Pope Francis to celebrate Holy Thursday with prisoners
Pope Francis will celebrate the Holy Thursday Mass of the Lord’s Supper with prisoners in Velletri, about 36 miles south of Rome. The Pope will celebrate the Mass and the foot-washing ritual at the Velletri Correctional Facility on April 18, the Vatican announced last week.
The late-afternoon visit will include a meeting with prisoners, prison staff, police and local leaders, as well as an exchange of gifts with the head of the facility.
The Pope is to wash the feet of 12 prisoners, the Vatican said.
Pope Francis has made it a tradition to celebrate the Holy Thursday Mass with people who could not come to the Vatican or the Basilica of St John Lateran for the celebrations.
In his first year as Pope in 2013, he chose a juvenile detention facility to celebrate Holy Thursday. The next year he washed the feet of people with severe physical handicaps at a rehabilitation center. That was followed by men and women detainees at Rome’s Rebibbia prison in 2015, refugees in 2016, inmates at a jail in the Italian town of Paliano in 2017, and prisoners at Rome’s ‘Regina Coeli’ jail in 2018.
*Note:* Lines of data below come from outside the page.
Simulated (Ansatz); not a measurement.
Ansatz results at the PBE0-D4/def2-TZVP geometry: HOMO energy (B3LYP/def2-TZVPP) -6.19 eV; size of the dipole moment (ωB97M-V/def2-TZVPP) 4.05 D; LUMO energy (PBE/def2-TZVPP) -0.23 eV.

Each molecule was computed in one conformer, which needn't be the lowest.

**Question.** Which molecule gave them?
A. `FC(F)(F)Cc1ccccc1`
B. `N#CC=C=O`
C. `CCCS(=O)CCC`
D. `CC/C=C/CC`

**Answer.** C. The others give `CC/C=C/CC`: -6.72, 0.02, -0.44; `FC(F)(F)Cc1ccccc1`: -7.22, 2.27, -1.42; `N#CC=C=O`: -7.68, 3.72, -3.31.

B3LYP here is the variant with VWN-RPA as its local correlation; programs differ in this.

Religions join together in promoting dignity and peace, Pontiff says
Reflecting upon his recent apostolic journey to Morocco, Pope Francis said that God desires a greater sense of fraternity among Catholics and Muslims as “brother children of Abraham”.
“Some may ask, ‘But why does the Pope visit the Muslims and not only the Catholics?’” Pope Francis said in St Peter’s Square. “With Muslims, we are descendants of the same father, Abraham,” he said. “What God wants is fraternity between us in a special way,” he added, noting that this was the motive behind his travels.
Pope Francis offered thanks to God that his trip to the Moroccan capital of Rabat March 30-31 was “another step on the path of dialogue and encounter with our Muslim brothers and sisters”.
On his first day in Morocco, Pope Francis signed an ‘Appeal for Jerusalem’ with the Moroccan King Mohammed VI. The joint-declaration called for Jerusalem to be preserved as a “peaceful place of meeting for the three monotheistic religions”, the Pope explained.
Religions have the essential role of “defending human dignity and promoting peace, justice and care for creation, that is our home common”, Francis said.
Vatican upholds verdict after archbishop appeals abuse allegations
The Congregation for the Doctrine of the Faith have announced that, following an appeal, the Vatican’s court has upheld last year’s verdict finding an archbishop in Guam guilty of abuse of minors.
A release from the CDF on April 4 said that Archbishop Anthony Apuron (73), was found “guilty of delicts against the Sixth Commandment with minors”. The decision, made February 7, is considered final.
Archbishop Apuron was sentenced to privation of the office of Archbishop of Agana and forbidden from using the insignia attached to the rank of bishop, such as the mitre and ring. He is also forbidden from living within the jurisdiction of the archdiocese. He was not removed from ministry or from the clerical state, nor has he been assigned to live in prayer and penance.
Archbishop Apuron was in March 2018 found guilty of “certain” unspecified charges and he immediately filed an appeal.
Having been found guilty of sexual abuse of minors, the penalty levelled against him is unusual – often a cleric found guilty of such crimes would be removed from the clerical state.